Paperback or Ebook? How to get the most out of your book content
Even if your idea is to see your hard work appear in a printed format, it has become increasingly important to also sell your published work as an ebook. While having a physical copy of a book is always desirable—there is no denying that—nowadays, success is often defined by the number of copies sold, and you are much more likely to sell ebooks online than you are to sell printed ones in a physical bookstore.
There are many reasons why selling ebooks is beneficial to the indie author:
- it saves costs on print and shipping
- readers have direct access to the content from wherever they are in the world
- you can sell overseas without any additional costs
- and you can do it all from your desk at home.
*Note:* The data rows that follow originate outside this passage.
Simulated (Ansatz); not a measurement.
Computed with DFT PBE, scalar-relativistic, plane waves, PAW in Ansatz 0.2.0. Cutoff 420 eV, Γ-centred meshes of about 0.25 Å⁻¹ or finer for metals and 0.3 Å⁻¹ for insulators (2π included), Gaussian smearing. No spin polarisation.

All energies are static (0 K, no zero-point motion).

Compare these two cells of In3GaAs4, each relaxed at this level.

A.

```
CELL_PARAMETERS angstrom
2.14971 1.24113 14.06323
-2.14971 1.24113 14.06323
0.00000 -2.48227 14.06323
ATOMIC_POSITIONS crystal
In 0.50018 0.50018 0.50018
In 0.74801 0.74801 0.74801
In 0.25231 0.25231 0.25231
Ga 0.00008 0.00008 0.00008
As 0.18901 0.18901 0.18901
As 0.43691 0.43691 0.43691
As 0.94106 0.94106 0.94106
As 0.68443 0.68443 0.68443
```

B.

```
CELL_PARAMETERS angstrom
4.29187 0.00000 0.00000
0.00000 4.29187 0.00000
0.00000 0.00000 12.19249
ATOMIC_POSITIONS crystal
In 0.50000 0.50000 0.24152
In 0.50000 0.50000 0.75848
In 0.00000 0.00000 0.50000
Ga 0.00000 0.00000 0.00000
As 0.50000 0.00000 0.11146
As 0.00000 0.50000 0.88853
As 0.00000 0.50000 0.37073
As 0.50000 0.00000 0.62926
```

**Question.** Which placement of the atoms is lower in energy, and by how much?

This is not to say that print books are worthless. On the contrary! If you have a specific reason behind going print (e.g. they are what your particular niche of readers expect from you, or you want to have them as handouts at certain types of large events), they can be a great idea. However, with the majority of indie authors’ success coming from online book sales, going this route is a no-brainer. With the ebook market in the US, Canada, UK and Australia being considered “mature,” and other countries moving in the same direction, it is no surprise that 90% of indie authors decide to go solely with ebook distribution, and that a majority of authors find more success this way than by using a more traditional distribution source.
Creating an ebook out of your content doesn’t have to be difficult at all. There are many different services out there that can help you format your content into the appropriate file for the platform(s) you are publishing on. I would recommend checking out Createspace, BookBaby, Pronoun (formerly Vook) and Smashwords. I recently also discovered a service called PublishXPress which easily converted my .doc into an .epub, and then used Pronoun to publish for free on Amazon, Barnes & Noble, Kobo, iBooks, and Google Play, with my only cost being the purchase of the ISBN.
While the easiest option may seem the most interesting to you, I do recommend asking yourself the following questions before you select a service, as you don’t want to end up losing time and money that a little thorough research could save you in the long run.
- Where is your e-book distributed?
E-book marketplaces don’t always come in the form of one-size-fits-all. You want to be sure that the channel, outlet, or e-retailer where your book is available attracts the kind of readers suited to your brand of literature.
- Can you make changes to your e-book after it goes on sale?
A benefit of digital literature, compared to “hard” literature, is the fact that it can evolve over time. You may be the kind of author who considers their output as good as written in stone. But if you’re the type who appreciates post-editing, you’ll want to be sure you’re well accommodated.
- Do you control the price?
If you’re a first-time seller, it may be interesting to let someone else work out the pricing for you. However, if you’ve been around the block a few times, no one will know better what your readers are ready to pay than you.
- What is the fee structure? Is there an upfront fee? What is the royalty structure?
It’s not necessarily that one structure is better than another, or that certain structures are fraudulent–you’re just better off being aware beforehand and avoiding any surprises.
- What file formats are accepted?
After you have written your ebook in Microsoft Word, Pages, or Scrivener you may need to convert the file so it can be read on a digital device (typically to .mobi or .epub). Kindle Direct Publishing (KDP) allows many formats to make it easier on authors, but not all publishing platforms accept this many file types.
- Who owns the ebook files after they are created?
This is a big one. As a budding author, you need to tread carefully here. As an experienced indie author, you probably already know what to do. If ever in doubt, just know this: if you’re ever putting yourself in position to surrender rights, you’d better be getting something awfully valuable in exchange. Otherwise, stick to the game plan and make your own way, with your digital rights firmly in hand.
The process may seem a little daunting at first, but it is a lot easier and more cost-effective than distributing print, and the benefits cannot be overlooked. If you have found a specific service or method that works well for you, I would love to hear about it!